Feds say they made a mistake when approving powdered alcohol 'Palcohol' labels

It may be longer than previously expected before you see powdered alcohol on liquor store shelves.

The U.S. Treasury's Alcohol and Tobacco Tax and Trade Bureau, or TTB, is now saying they made a mistake when approving the product called Palcohol.

The TTB originally approved seven different Palcohol labels on April 8, including margarita and mojito flavors. According to the TTB's website, those labels have now been "suspended."

Palcohol's official website, which has been heavily reworked over the past few days, offers a bit more clarification: "We have been in touch with the TTB and there seemed to be a discrepancy on our fill level, how much powder is in the bag. There was a mutual agreement for us to surrender the labels."

"This doesn't mean that Palcohol isn't approved. It just means that these labels aren't approved," the Palcohol website states. "We will re-submit labels. We don't have an expected approval date as label approval can vary widely."

Critics expressed concern about people abusing the powdered alcohol.

As for snorting the powder, the company warns, "We have seen comments about goofballs wanting to snort it. Don't do it!"

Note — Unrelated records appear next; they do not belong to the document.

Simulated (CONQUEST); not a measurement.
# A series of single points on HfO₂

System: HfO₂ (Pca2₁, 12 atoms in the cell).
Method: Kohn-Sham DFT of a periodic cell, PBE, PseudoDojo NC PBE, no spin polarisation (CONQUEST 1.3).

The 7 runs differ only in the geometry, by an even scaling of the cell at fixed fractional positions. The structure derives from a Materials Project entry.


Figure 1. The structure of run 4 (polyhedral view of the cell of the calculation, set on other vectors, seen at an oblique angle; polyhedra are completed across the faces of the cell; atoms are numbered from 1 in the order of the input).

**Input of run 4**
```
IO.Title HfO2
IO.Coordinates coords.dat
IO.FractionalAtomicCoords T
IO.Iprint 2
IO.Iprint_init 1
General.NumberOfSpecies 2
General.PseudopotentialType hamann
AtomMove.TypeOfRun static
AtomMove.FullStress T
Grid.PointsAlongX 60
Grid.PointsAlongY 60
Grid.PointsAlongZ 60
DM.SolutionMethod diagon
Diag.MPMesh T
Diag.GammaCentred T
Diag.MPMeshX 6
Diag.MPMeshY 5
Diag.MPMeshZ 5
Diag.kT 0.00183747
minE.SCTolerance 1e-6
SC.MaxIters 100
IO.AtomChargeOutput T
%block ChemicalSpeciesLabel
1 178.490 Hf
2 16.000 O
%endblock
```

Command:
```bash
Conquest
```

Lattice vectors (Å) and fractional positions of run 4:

"To take precautions against this action, we've added volume to the powder so it would take more than a half of a cup of powder to get the equivalent of one drink up your nose," the website states. "You would feel a lot of pain for very little gain."

If you don't want to wait on regulators for your powdered booze, Popular Science has a recipe for home-made powdered alcohol. But follow the advice emphasized by Palcohol and "please use it responsibly."